Hacker News new | ask | show | jobs
by dtujmer 2750 days ago
I think Sam Harris put it like this: for free will, it doesn't even matter if reality is deterministic or random because the determinism or randomness are found at the quantum level, many levels "below" neurological free will.

Let's say we have Universe 1 (deterministic) and Universe 2 (random). You face a choice - raise your left hand or your right hand. In U1, if you went back in time several times, you would always pick the same hand because the configuration of matter in the universe would "require" that the next step, globally, is you raising that same hand. In U2, if you went back in time, there could be some variance - maybe you'd pick the other hand 50% of the time - but this variance would happen on a quantum level and only manifest neurologically/physically. I still see no possibility of the classical idea of free will there.

2 comments

wasnt there a story linked here a couple weeks ago about neurons possibly having some sensitivity to quantum interactions? Wouldn't that mean that the quantum level is not actually below neurological free will?
> I still see no possibility of the classical idea of free will there.

That's because you're mistaken that the classical version of free will requires the ability to do otherwise in the sense of making different choices after rewinding time.

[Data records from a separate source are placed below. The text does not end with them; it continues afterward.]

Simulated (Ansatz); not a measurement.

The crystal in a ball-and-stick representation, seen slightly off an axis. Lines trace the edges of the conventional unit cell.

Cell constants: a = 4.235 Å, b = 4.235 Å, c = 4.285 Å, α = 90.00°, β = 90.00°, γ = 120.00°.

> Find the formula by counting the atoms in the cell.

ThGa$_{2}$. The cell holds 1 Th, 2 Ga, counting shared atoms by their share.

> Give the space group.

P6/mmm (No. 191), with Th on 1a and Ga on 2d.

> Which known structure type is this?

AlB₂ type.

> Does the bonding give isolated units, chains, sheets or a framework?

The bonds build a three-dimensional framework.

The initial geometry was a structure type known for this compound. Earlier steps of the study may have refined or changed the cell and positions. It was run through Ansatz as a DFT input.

Consider what that actually means: an outcome that is different every time you sample it, even going back in time, is classified as a random phenomena. That's not what free will means, classically. Where is the will if your choices are random?

Furthermore, the Frankfurt cases debunked this old notion of the principle of alternate possibilities back in the 60s. Sam Harris is simply mistaken about the applicability of this principle.